Dems Declare EV War on Musk
Gavin Newsom and Joe Biden are trying to stack the deck against Tesla, Elon Musk’s highly successful electric vehicle enterprise.
Over its history, Tesla has become the most recognized maker of electric vehicles. This has given Elon Musk the pocket change to buy Twitter and grow his other ventures, such as SpaceX and The Boring Company.
All that Tesla growth, though, has come at a price — for taxpayers. While Tesla is a household word among EVs, its growth came with a lot of help from government at both the federal and state levels. As The Wall Street Journal points out: “In 2009 the Obama Administration helped Tesla get out of the gate with a $465 million loan. California also exempted Tesla’s equipment purchases from sales tax to induce it to build a factory in the state. Tesla boasted a near monopoly on EVs for many years, and it has benefited from the $7,500 per vehicle federal tax credit and California’s rebates that ranged from $2,000 to $7,500.”

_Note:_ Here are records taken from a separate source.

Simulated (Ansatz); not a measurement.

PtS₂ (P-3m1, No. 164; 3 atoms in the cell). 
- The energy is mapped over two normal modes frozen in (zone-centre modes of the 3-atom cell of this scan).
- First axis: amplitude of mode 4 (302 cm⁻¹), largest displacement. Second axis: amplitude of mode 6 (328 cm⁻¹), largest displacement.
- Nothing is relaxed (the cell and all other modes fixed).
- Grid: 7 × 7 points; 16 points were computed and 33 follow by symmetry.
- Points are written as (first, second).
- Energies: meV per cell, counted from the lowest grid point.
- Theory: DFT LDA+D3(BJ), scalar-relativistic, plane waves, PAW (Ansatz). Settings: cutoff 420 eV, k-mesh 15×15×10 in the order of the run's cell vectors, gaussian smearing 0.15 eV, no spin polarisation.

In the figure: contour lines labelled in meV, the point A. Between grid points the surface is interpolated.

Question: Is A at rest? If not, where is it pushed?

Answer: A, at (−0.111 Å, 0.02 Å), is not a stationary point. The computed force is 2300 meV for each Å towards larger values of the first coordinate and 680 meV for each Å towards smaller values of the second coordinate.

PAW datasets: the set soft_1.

Due to a budget hole, California’s EV rebate program came to an end last year, but Governor Gavin Newsom is vowing to restore it if President Trump does away with the federal program as he’s threatened. However, Newsom’s renewal will come with a major exception: Tesla buyers won’t be allowed to partake in the tax savings. Why not? As a Newsom spokesperson said, their exclusion will “promote competition” because Tesla holds a market share of over 50%.
But Scott Pinsker of PJ Media reveals the real truth, asking, “Why does Newsom want to reinstate the EV tax credit, but deliberately exclude Tesla? Simple: BMW and Hyundai aren’t jeopardizing Newsom’s power base. By contrast, Musk and Tesla are — which is why they must be singled out and punished.” Punished just like California drivers of gas-powered vehicles, who will be coughing up an extra $1,000 a year or more for gasoline that conforms with more stringent emission standards as well as supply requirements that require refiners to maintain ready stocks of gasoline.
On the other hand, Rivian, which manufactures an EV truck and SUV, is gaining largesse from both the federal government and two states. Illinois is pledging $827 million in incentives for Rivian to expand production at its plant there, but more importantly, the federal government is reportedly giving a $6 billion loan to Rivian to build a new plant in Georgia with the capacity to make 400,000 SUVs and crossovers. This goes along with $1.5 billion in state incentives announced back in 2021 when the plant was supposed to go online in 2024 with the promise of 7,500 jobs. At $6 billion, the per-job cost is “insane,” according to former GOP presidential candidate and DOGE co-director Vivek Ramaswamy, who said the loan — to a company that reportedly is losing almost $40,000 on each vehicle it sells — “smells more like a political shot across the bow” at Musk and Tesla.
At this point, it’s worth remembering that Elon Musk was once the darling of the Left — until they went off the deep end. And that was before he bought X and began palling around with Donald Trump. Now Elon’s dead to them, and Trump is enjoying his company.
Thanks to his new role in the aforementioned Department of Government Efficiency, though, Musk may be able to get the last laugh on Gavin Newsom and Joe Biden’s excessive federal subsidies. And that would benefit everyone else — especially those of us who neither have the desire for an EV nor want to help pay for someone else’s.